Shelter workers vote on national strike

Submitted by AWL on 22 February, 2008 - 2:46

On Thursday 21 February, we will find out if some 450 members of the TGWU/Unite have voted in favour of national strike action, an event which would be a first in Shelter's 41-year history.

They are faced with a package of cuts which will result in all 800+ staff working two and a half extra hours per week (unpaid) and without the current incremental pay scale which they are currently entitled to (worth £2k-£3k on top of starting salaries).

On top of this, scores of frontline advice and support staff are to be made redundant and “redeployed” into lower-paid jobs in a "new operating model", which will effectively mean that they are doing exactly the same jobs as they were before but for nearly £3000 per year less. For these staff the total paycut will be nearly £5k per year, on top of below-inflation pay increases for the last two years and the 07/08 pay claim talks stalled at 2.75%.

The drive to impose these “organisational changes” on resistant staff has led Shelter management to stoop to the most verminous of tactics. Staff have been issued with a "contract variation memo" and told to sign it or have their contracts of employment terminated with an offer of re-engagement.

These bullying tactics have led to hundreds of new workers joining the union, and a definite awakening to some of the ideas of class struggle among the staff.

The result of the ballot will tell us whether the fight in Shelter will continue, and the whole of the voluntary sector, workers and bosses, will have their eye on what happens next.

The New Labour government continues to pursue its agenda of privatisation by contracting out social care and legal aid services to the private and "third" sectors - Shelter's management want to emulate the reviled Capita (they even went to one of Capita's offices on a fact-finding mission last year) by increasing their share of legal aid contracts. But Capita provide a notoriously awful service with low paid, poorly trained staff giving bad advice while the company's shareholders rake in the profits.

Shelter's senior management have refused to deny that they have awarded themselves (with the help of Shelter's Board of Directors) huge hikes in pay at the beginning of 2007, just a few months before they announced these devastating cuts to staff pay and conditions.

This dispute may mark an important change in the voluntary sector. If workers in Shelter win, we may see more voluntary sector workers in other charities and NGOs taking on their employers to try and halt the increasing corporatisation of the sector and the onset of self-serving managerialism.

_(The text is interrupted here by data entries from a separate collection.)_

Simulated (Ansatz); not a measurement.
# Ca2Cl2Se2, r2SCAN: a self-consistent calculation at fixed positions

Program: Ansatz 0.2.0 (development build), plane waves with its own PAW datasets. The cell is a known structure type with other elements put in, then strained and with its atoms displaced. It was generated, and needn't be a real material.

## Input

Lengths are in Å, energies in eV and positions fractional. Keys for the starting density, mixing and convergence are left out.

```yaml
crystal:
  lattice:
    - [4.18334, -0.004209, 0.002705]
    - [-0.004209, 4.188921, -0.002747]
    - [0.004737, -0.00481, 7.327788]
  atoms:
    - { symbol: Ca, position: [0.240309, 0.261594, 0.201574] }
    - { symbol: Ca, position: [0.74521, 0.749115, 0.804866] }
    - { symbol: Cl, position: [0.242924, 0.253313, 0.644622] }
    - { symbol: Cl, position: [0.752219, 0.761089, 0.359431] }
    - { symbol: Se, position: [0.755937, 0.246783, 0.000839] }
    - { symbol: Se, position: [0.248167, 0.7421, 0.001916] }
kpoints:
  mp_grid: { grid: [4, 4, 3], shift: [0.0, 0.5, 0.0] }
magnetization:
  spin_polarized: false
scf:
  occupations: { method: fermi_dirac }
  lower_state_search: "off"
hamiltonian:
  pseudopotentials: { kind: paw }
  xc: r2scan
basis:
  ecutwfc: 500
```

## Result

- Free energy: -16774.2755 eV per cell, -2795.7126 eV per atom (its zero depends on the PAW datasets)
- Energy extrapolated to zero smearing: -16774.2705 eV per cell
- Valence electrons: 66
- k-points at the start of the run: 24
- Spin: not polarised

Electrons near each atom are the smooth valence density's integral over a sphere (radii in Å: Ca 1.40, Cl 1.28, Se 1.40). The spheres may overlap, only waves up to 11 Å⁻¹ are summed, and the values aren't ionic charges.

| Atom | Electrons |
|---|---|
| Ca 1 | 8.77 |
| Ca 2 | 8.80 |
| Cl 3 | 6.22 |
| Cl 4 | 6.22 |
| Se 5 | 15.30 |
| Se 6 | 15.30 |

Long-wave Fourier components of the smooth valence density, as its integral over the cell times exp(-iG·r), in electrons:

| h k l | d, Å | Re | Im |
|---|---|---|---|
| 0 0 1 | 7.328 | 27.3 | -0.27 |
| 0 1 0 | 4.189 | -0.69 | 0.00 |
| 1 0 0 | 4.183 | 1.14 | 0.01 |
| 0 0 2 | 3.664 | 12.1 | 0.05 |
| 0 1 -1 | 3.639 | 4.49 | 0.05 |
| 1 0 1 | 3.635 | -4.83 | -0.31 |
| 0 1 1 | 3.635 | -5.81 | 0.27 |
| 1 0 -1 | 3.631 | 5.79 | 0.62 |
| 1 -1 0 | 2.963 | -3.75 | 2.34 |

If they lose, it may give the green light to the management of other charities to push through similar changes.

Either way, we could see the voluntary sector becoming a more central frontier in the class struggle - if the battle is won, the victory will be important for all workers.

If the battle is lost, the political dead end that is charity will become yet more futile.

Shelter is an organisation that supposedly campaigns against homelessness and bad housing by providing advice on the ground and by lobbying the government to make policy changes. The irony here is that Shelter management, by attacking their staff in this way, are contributing to the same economic process that creates homelessness and bad housing in the first place.

As socialists, we must first and foremost support the workers at Shelter in fighting off this most despicable of attacks and fight against the Thatcherisation of the not-for-profit sector.

But we must also seek to involve more of these workers in "big politics", the kind of politics that seeks to alleviate social ills like homelessness by smashing their root cause - capitalism.